Playing their second game under interim coach Randy Cunneyworth, the Canadiens bounced back after allowing the first goal to tie the game on a Tomas Plekanec score. They also cut the lead to 3-2 with just 1:14 left in regulation and had some extra-attacker chances in the final minute to once again even the score.
Those were among the promising signs to Cunneyworth, whose team is now 0-2-0 with him at the helm and 3-3-3 in its last nine.
"I think we can look at the push at the end as a positive. I think the fact that we did not quit and we actually put them at risk very late in the game behind a goal, I think that says a little bit about the character," said Cunneyworth. "We had some mistakes at inopportune times that really hurt us, but I think we can learn from those mistakes. I think we have to make those percentage plays that don't put our team at risk. I thought it was a step in the right direction.

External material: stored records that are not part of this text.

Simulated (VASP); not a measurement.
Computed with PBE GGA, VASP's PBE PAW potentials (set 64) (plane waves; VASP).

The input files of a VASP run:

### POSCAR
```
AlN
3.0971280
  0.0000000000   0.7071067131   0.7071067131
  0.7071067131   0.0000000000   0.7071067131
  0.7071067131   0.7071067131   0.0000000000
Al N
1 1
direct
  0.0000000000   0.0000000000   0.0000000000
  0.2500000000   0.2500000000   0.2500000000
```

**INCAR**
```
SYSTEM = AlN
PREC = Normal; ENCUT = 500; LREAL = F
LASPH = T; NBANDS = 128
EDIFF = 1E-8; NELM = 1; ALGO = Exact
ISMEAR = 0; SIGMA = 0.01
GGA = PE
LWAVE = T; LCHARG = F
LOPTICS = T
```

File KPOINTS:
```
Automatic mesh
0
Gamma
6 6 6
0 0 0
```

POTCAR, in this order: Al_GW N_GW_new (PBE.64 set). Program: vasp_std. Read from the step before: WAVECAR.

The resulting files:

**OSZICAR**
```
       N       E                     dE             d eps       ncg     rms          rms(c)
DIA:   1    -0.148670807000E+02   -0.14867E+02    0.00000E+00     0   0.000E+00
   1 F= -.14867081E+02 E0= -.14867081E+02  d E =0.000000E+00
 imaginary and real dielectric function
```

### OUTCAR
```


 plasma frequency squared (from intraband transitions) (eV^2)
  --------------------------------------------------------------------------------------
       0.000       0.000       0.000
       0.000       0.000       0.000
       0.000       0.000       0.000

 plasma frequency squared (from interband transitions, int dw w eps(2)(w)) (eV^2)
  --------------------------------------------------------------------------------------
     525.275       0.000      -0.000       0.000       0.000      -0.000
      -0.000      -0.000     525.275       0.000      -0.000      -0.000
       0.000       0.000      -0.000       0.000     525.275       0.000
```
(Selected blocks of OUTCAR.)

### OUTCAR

"We certainly did a few more things that were more team-oriented and the battle was there. That's obviously a very good team that we were up against and we know it's a difficult place to play, but I thought we certainly put our best foot forward and battled hard."
Marchand's goal proved to be the game-winner, and it came after one of those mistakes Cunneyworth talked about. With the Bruins ahead 2-1, Patrice Bergeron chopped the puck off Travis Moen's stick at the Montreal blue line. Tyler Seguin pounced on the loose puck and fed Marchand for a falling-down goal past Carey Price (28 saves).
"That's an important time and a place where you don't want to make that play," said Cunneyworth. "But again, there are other instances that we have to learn from and that's one of them. I think if we kind of reduce those situations and plays, I think we'll be on a better foot."
Pouliot scored the game's first goal off a faceoff play signaled by Rich Peverley, who won the draw forward so Pouliot could win a race and then beat Price 12:13 into the game. It was Pouliot's sixth goal of the season, but his first against the team that let him leave as a free agent last summer.
"It always feels good. Obviously winning is a lot better, it feels great," said Pouliot. "And putting a goal out there, it feels good. Price almost had me there on the stick. It feels good."
Plekanec's first goal in seven games evened the game 73 seconds later. Just 2:42 into the second period, Andrew Ference pinched up to the left dot in the attacking zone and carried the puck behind the Canadiens' net. His pass to the front deflected off the outside of Krejci's boot and past Price. The video review upheld the goal and the 2-1 lead.
The Bruins are scheduled to have Lucic back for their next game Friday at home against Florida. They might have a completely healthy team or might have a player or two or more go down between now and then. Regardless, everyone seems to be on the same page.
"I think it helps when you have expectations that are the same for every line, and the system's the same for every line," said Ference. "I think that makes it easy for guys to transfer from one spot to the next. It's not like there’s a different set of rules for Looch's line compared to the fourth line. People are expected to do the same thing, so it probably eases the transition, I think, when players get moved around."